6. Without Prejudice. rounds of non-granting of section 54/54F exemption on the facts and circumstances of the case.

(i) The learned Commissioner (Appeals) was not justified in not granting deduction under section 54 of the Act on the flats received by the Appellant in lieu of Development Agreement entered into by the Appellant on the facts and circumstances of the case.

(ii) The learned Commissioner (Appeals) failed to appreciate that there was a residential property on the land which was a subject matter of the development prior to the development.

(iii)The learned Commissioner (Appeals) failed to appreciate the evidences on record like confirmation from the developer, surrender of electricity meter acknowledgement etc., on the facts and circumstances of the case.

(iv) Without Prejudice, the learned Commissioner (Appeals) erred in not granting exemption under sections 54F of the Act on the facts and circumstances of the Act.

7. Grounds on Levy of interest under section 234A and 234B in accordance with law.

The levy of interest under section 234 A and 234 B of the Act is bad in law as the period, rate, quantum and method of calculation adopted on which interest is levied are all not discernable and are wrong on the facts of the case

8. The learned Commissioner (Appeals) erred in not adjudicating the case of the Appellant on the merits of the matter on the facts and circumstances of the case.

9. The Appellant craves leave to add, alter, substitute and delete any or all of the grounds of appeal urged above.

10. For the above and other grounds to be urged during the hearing of the appeal the Appellant prays that the appeal be allowed in the interest of equity and justice.

4. Ground Nos. 1 and 8 to 10, being general in nature and not urged, are dismissed as infructuous.

5. Ground No. 7-Charging of interest under section 234A and 234B of the Act

5.1 In this ground (supra), the assessee denies himself liable to be charged interest under section 234A and 234B of the Act. The charging of interest is consequential and mandatory and the assessing officer has no discretion in the matter. This proposition has been upheld by the Hon’ble Apex Court in the case of Anjum H. Ghaswala (2001) 252 ITR 1 (SC) : 2001 TaxPub(DT) 1637 (SC) and I, therefore, uphold the action of the assessing officer in charging the assessee the aforesaid interest under section 234A and 234B of the Act. The assessing officer is, however, directed to re-compute the interest chargeable under section 234A and 234B of the Act, if any, while giving effect of this order.
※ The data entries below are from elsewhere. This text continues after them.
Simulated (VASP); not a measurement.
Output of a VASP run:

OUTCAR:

6. Ground No. 3: Transfer as per section 2(47)(v) of the Act

6.1 In this ground (supra), the assessee contends that the authorities below failed to appreciate that there was no event of ‘transfer’ as defined in section 2(47)(v) of the Act in the case on hand as no possession was handed over to the developer after entering into the JDA and therefore there was no question of capital gains arising to the assessee.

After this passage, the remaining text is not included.